On Bloomsday, fans of James Joyce celebrate Ulysses

SUNDAY, JUNE 16: Get ready! Take a deep breath and loosen your tongue to read aloud …

Stately, plump Buck Mulligan came from the stairhead, bearing a bowl of lather on which a mirror and a razor lay crossed. A yellow dressinggown, ungirdled, was sustained gently behind him on the mild morning air.

He held the bowl aloft and intoned:
Introibo ad altare Dei.

Halted, he peered down the dark winding stairs and called up coarsely: Come up, Kinch. Come up, you fearful jesuit.
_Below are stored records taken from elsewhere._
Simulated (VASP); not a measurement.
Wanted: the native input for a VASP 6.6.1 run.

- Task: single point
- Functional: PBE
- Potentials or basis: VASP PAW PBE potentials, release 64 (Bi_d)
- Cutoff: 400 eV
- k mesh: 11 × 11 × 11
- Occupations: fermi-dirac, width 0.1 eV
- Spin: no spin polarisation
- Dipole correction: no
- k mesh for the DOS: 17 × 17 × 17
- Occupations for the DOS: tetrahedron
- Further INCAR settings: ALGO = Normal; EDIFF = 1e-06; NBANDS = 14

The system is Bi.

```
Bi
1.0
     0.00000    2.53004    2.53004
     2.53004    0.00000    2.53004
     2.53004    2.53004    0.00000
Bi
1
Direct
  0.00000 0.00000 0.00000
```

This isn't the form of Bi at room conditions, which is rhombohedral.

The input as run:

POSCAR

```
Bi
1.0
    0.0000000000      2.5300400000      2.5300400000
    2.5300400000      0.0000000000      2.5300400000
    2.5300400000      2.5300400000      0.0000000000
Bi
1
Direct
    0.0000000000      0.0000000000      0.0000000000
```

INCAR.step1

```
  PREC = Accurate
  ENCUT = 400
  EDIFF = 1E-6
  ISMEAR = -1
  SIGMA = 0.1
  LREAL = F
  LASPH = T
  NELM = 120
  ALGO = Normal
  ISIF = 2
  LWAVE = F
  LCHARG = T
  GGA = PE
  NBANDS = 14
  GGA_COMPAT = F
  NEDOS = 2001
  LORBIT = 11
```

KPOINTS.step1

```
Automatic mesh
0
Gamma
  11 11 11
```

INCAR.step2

Solemnly he came forward and mounted the round gunrest. He faced about and blessed gravely thrice the tower, the surrounding country and the awaking mountains.

And, there you go!
These opening lines already are saluting James Joyce’s classic Ulysses. That’s the way countless fans around the world salute Joyce today—cracking open copies of Ulysses and reading the text aloud. The novel is set in Dublin on June 16, 1904, and was published as a complete novel 91 years ago in Paris (parts of it were serialized earlier from 1918-1920). The novel begins on a real stone tower, where Joyce spent a very brief but tumultuous part of his life. And, once again, Joyce fans will gather at what is called James Joyce Tower to do the one thing all Joyce fans do on Bloomsday—read aloud from Ulysses.


Wikipedia provides an overview of Bloomsday celebrations in Ireland, Hungary, Italy, Australia and the U.S. Wikipedia also includes this summary of the very first Bloomsday in 1954:

Bloomsday (a term Joyce himself did not employ) was invented in 1954, on the 50th anniversary of the events in the novel, when John Ryan—artist, critic, publican and founder of Envoy magazine—and the novelist Flann O’Brien organized what was to be a daylong pilgrimage along the Ulysses route. They were joined by Patrick Kavanagh, Anthony Cronin, Tom Joyce (a dentist who, as Joyce’s cousin, represented the family interest) and AJ Leventhal (Registrar of Trinity College, Dublin).

Ryan had engaged two-horse drawn cabs, of the old-fashioned kind, which in Ulysses Mr. Bloom and his friends drive to poor Paddy Dignam’s funeral. The participants were assigned roles from the novel. They planned to travel around the city through the day, visiting in turn the scenes of the novel, ending at night in what had once been the brothel quarter of the city, the area which Joyce had called Nighttown. The pilgrimage was abandoned halfway through, when the weary companions succumbed to inebriation and rancor at the Bailey pub in the city center, which Ryan then owned, and at which, in 1967, he installed the door to No. 7 Eccles Street (Leopold Bloom’s front door), having rescued it from demolition.


Looking for an observance around your home? Check with local libraries, Irish-themed organizations and institutions. Or, start your own—it only takes a circle of friends to begin the annual practice. Events are scattered across the U.S., often in unlikely places.

Want some examples? Let’s start on the East Coast. In Portland, Maine, an American Irish Repertory Ensemble has a whole series of daily events leading up to Bloomsday, according to a report in the Portland Daily Sun. Orlando, Florida, is holding its second annual Bloomsday celebration, according to Orlando Weekly. In New Orleans, an array of writers and media people will converge on the Irish House, NOLA online reports. Chicago has at least one event on the Southside at O’Rourke’s Office from 6 to 10 p.m. on Sunday. Participants are invited to come and share in the reading.

The Irish Writers Centre in Dublin is home to the biggest Bloomsday bash each year.

Does Bloomsday qualify as a religious observance?
As Joyce would have said: You be the judge! Of course, it is impossible for anyone to read much of Joyce and not find layer upon layer of religious reflection. Check out the Wikiquotes page listing passages often quoted from Ulysses. Perhaps reviewing those gems will inspire you to get a copy and read along this week!